What molecules are we?
Frankincense, also called olibanum, is a resin obtained from trees in the genus Boswellia that grow in Africa and Asia. One of the first aromatic materials used by humans, it dates to the late fourth millennium BCE. It and myrrh1 are familiar as gifts offered to the Christ child by the Magi in the Christian gospel.
Surprisingly, the main odor ingredients in frankincense were only recently discovered. In the 2016 seminal article on this discovery, Nicolas Baldovini and collaborators at the University of Nice Sophia Antipolis (France), Albert Vieille SA (Vallauris, France), and the University of Turin (Italy) reported the isolation and characterization of (+)-cis- and (+)-trans-2-octylcyclopropanecarboxylic acids, which they called olibanic acids after frankincense’s alternative name. The 3-D image above represents the more fragrant cis isomer.

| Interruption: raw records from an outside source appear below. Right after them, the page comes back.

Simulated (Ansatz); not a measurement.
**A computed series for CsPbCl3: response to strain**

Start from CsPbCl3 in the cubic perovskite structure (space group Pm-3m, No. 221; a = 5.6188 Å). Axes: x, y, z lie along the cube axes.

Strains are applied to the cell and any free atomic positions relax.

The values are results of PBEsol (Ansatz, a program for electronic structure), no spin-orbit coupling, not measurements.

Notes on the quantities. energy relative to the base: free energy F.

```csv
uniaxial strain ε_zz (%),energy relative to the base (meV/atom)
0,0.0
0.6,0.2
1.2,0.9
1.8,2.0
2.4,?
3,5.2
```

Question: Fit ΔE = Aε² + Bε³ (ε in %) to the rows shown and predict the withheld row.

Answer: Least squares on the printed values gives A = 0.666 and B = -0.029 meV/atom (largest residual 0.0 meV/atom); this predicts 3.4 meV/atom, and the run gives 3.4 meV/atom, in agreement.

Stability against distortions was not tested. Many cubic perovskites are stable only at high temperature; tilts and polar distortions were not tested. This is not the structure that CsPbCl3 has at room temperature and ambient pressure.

The olibanic acids constitute only ≈0.2 wt% of the oil derived from frankincense; but the authors’ olfactory tests showed that they are responsible for the aroma of the resin, which they describe as the “smell of old churches”. The researchers synthesized the two (+)-diastereomers as well as their (–)-counterparts, which do not exist in frankincense. The synthetic (+)-diastereomers are identical with the natural compounds that were extracted from B. carterii and B. frereana, species that grow in mountainous regions on both sides of the Gulf of Aden and the Red Sea.
This holiday season, give thanks to Baldovini and his colleagues for solving the mystery of frankincense!